Pakistan Prime Minister Nawaz Sharif said on Tuesday that his country and Turkey were exploring a political solution to the Yemen conflict and invited Iran to join their efforts.
"Iran should also join the discussion and evaluate whether their policy is correct," Sharif said, during a debate in Pakistan's parliament over whether the country should join the Saudi-led Sunni military offensive against Shiite Houthi rebels in Yemen.
Defense Minister Khawaja Asif said on Monday that the Saudi government had asked Islamabad to provide troops, fighter jets and warships for its campaign against the rebels who are allegedly backed by Iran.
Most Pakistani legislators expressed concerns that getting involved in Yemen would further widen a domestic sectarian divide that had claimed thousands of lives over the decades.
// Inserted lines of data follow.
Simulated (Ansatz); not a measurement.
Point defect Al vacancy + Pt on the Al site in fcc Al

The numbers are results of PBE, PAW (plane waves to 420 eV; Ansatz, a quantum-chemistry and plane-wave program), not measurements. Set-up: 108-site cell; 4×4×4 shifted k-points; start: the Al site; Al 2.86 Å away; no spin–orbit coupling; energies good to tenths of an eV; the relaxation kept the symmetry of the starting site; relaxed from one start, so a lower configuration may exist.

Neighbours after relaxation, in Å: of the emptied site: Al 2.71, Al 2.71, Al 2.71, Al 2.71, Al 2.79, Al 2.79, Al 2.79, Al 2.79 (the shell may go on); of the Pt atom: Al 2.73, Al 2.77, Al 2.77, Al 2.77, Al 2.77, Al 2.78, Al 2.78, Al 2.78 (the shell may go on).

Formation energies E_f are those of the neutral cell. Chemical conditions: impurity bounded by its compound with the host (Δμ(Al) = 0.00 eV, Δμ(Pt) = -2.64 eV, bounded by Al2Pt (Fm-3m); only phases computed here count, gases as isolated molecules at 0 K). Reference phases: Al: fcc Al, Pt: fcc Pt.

Sharif said he would contact Malaysian and Indonesian leaders to rally the support of the Muslim world to end the conflict peacefully. He visited Turkey this weekend.
The Iranian foreign minister is due to visit Pakistan on Wednesday, and discussions on Yemen are expected to dominate the agenda.
Pakistan's leadership has been staunchly allied with Saudi Arabia, but the country has recently been warming up its economic and political relations with Shiite Iran for its energy needs.
"It is a tough decision," said Irfan Shahzad, lead researcher at the Institute of Policy Study think tank. "Islamabad can ill afford to enrage both Saudis and Iranians."
The parliament might decide to send troops to defend Saudi Arabian territorial integrity, but would not participate directly in the war in Yemen, a minister told German Press Agency dpa ahead of the meeting.
"That is what we can do for the Saudis in a minimal possible way," said the minister, who requested anonymity, "we don't want our own country to suffer because of a conflict thousands of miles away."